A general remark: people often write that, unfortunately or not, Eilenberg-MacLane’s term “category” is not that of, say, Kant. But in fact if read this way here, following Lawvere, then the former is a good formalization of the latter, after all.
Care to provide a link to the MO question? Did it get deleted?
Fair enough. Not sure how much traction you’ll get here, either, since the number of people who can pass Hegelian thoughts through hopefully the clarifying lens of Lawvere’s proposed interpretation is rather small. And those few people might be busy with something else.
The answer to the third question is expanded on at Aufhebung of Becoming
Regarding the first question: All the other objects is what appears in between as the two opposite extremes of the initial opposition are pulled apart:
$\varnothing \longrightarrow X \longrightarrow \ast$.
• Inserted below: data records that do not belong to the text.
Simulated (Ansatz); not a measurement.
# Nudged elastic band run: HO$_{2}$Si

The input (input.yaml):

This being a special case of the general way in which adjoint modalities exhibit all objects as equipped with two opposite properties, see here.
Hi Dean,
(1) The general rule is that types are objects and terms are morphisms. In intrinsic type theories, terms are uniquely typed, so one cannot have $a: A$ then also $a:B$ in a non-definitionally equivalent type. This section of Science of Logic addresses Aristotelian syllogistic logic. In the case of $f: A \to B$, glossed as ’All $A$ are $B$’, as it says latter there, often one works with a context, $C$. If then $A = \sum_{x:C} P(x)$ and $B = \sum_{x: C} Q(x)$, for predicates $P(x)$ and $Q(x)$, then $f$ might arise from an implication $P(x) \to Q(x)$. We’re perhaps inclined here to speak of a $c: C$ such that $P(c)$ and $Q(c)$ is true, and then have $c: A$ and $c:B$, but this isn’t strictly correct.
There’s a question of how the translation works from Hegel to Lawvere and to nLab, whether and how one requires some kind of agreement with the spirit of the writing of someone who lacked any formal means to say things we now can. But it may be easier to approach from the other side and take what’s in Lawvere and nLab as rather interesting, and reasonably inspired by Hegel. The portion on Being and Nothing begins here. As Urs writes, the adjoint modalities $\emptyset \dashv \ast$ is at the heart of this passage, expressing the unity of two moments. You can think of it generated by the adjoint triple, formed of left and right adjoints to the terminal functor $\mathbf{H} \to \ast$, so that $0$ and $1$ are distinct images of $\ast$ (full subcategories of $\mathbf{H}$).